Plastics production has grown exponentially since its creation. According to the study “Production, use, and the fate of all plastics ever made,” published in Science Advances magazine in 2017, 8.3 billion tonnes have been produced worldwide in the last 65 years – weighing the equivalent of 10,000 Eiffel Towers or 35,000 Empire State Building.

The problem is that only nine percent of all plastic waste gets recycled, while the rest ends up in nature. Eight million tonnes of plastics go into the ocean every year – a figure that may rise to 500 million by 2020 if the situation does not improve.

In Mexico, PET consumption reaches 722,000 tonnes per year. The country ranks first in bottled water consumption worldwide, according to the Environmental Commission of the Mexican House of Representatives, and second when it comes to soft drink bottles.

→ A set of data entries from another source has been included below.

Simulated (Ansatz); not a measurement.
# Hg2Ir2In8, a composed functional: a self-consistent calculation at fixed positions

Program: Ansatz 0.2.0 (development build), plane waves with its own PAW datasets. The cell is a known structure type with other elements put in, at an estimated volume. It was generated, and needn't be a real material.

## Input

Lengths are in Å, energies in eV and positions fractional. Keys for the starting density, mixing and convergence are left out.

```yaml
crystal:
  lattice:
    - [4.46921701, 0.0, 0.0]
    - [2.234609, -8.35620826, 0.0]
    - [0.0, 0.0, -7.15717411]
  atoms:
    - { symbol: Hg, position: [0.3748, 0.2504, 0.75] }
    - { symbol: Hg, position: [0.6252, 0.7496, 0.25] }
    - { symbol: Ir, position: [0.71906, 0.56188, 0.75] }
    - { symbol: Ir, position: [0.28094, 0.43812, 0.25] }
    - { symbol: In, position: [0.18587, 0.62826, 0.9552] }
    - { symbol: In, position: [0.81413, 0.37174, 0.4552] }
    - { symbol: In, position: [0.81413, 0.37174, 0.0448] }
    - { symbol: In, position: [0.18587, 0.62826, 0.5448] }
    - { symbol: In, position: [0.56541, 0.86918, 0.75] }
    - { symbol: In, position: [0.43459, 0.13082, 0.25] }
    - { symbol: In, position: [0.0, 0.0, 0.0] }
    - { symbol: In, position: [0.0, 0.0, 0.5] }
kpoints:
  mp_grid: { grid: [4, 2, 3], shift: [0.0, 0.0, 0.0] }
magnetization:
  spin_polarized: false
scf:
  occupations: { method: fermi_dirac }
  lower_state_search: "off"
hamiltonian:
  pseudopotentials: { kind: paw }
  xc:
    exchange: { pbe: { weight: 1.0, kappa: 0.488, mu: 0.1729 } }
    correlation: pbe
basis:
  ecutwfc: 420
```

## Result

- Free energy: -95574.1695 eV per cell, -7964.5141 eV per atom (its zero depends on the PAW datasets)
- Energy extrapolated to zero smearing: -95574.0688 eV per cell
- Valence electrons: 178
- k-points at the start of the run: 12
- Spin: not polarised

But the country has made important progress, according to the local environmental NGO Ecoce; PET collection and recycling increased from 6 to 58 percent in the last 15 years, ahead of Brazil (42 percent), Canada (40 percent) and the United States (31 percent). Norway’s recycling culture leads the way with a 95 percent rate.

Growing awareness of PET environmental consequences is encouraging people to take action. Mexico’s Carlos González, CEO of EcoDom, is an example. His company, based in Xicotepec de Juárez, Puebla, turns plastic waste into construction materials to build affordable housing for low-income families.

EcoDom uses plastic to create low-cost structural walls, earthenware, mezzanine and
thermal ceilings.

González grew up in the mountains near Puebla, one of the most disadvantaged regions in the country, surrounded by poverty, lack of access to decent housing and plastic pollution. He conceived and created his business model in 2012.

“Our goal is to deeply clean Mexico, and the world, of plastic by taking advantage of its properties’ potential for construction – it doesn’t biodegrade, get damp or moth-eaten,” the entrepreneur explains. The company recycles mainly PET, but also high-density Polyethylene (HDPE), polypropylene and acrylonitrile butadiene styrene (ABS), usually found in broken buckets, toys or bags.

González buys the material by the kilogram from small companies, or from independent collectors with whom the company regularly works. EcoDom also organises waste picking operations in Puebla, where volunteers join the firm’s employees to collect plastics from households or businesses.

“We select the plastics and grind them through an industrial process to turn them into flakes, which are then placed into a mould, melted and, once in a plasma state, taken to a press that applies pressure to produce the raw material for our products,” González explains.

The products are generated from grinding plastic into flakes before it is melted and goes
through a press to give it the desired shape.

To create a wall, the company transforms around six kilograms of plastics. The whole process costs from 50 to 60 Mexican pesos, or nearly three dollars.

EcoDom generates revenue from selling plastic-derived construction materials such as containing walls, earthenware, mezzanines and thermic roofs; but also from building houses and selling properties to low-income families.

Roughly 10 percent of its profits are destined for social causes. With these funds, the company is able to sell partially subsidised 42 square-metre houses for 5,000 pesos (USD 265) or single rooms for 1,000 pesos. Buyers are allowed to pay with work instead of money.

“Our houses cost less than others made entirely of concrete. One of the perks of our system is that the material can resist up to twice the load of traditional building materials, which speeds the construction phase and allows for savings of up to 25 percent of the total cost. Traditional building materials resist 2.5 kilos per square centimetre, whereas ours can hold up to 5.3 kilos per square centimetre,” says EcoDom’s CEO.

The company also started donating houses to families last year. So far, it has sold two houses and donated five houses and three bedrooms. Now, they are negotiating the terms of an agreement with Puebla’s Cuauhtémoc University to donate five other houses.

González began this project alone, but with help from his current partner, Eily Cristell Velázquez. Today EcoDom has three more shareholders. Together, they have invested more than eight million pesos so far, and have managed to stir interest from companies in India, Canada, France, Brazil, South Africa, Guatemala and the Dominican Republic. An agreement with the latter’s government is under negotiation, in a bid to tackle the massive plastic pollution problem off the coast of Santo Domingo that made headlines earlier this year.

González says he’s proud of what his company has achieved and plans to enlarge its scope through a franchise model. In December, he will join the Mexican construction company Haras to build 250 houses in Puebla. EcoDom hopes to provide the necessary materials and expertise to construct at least half of the houses.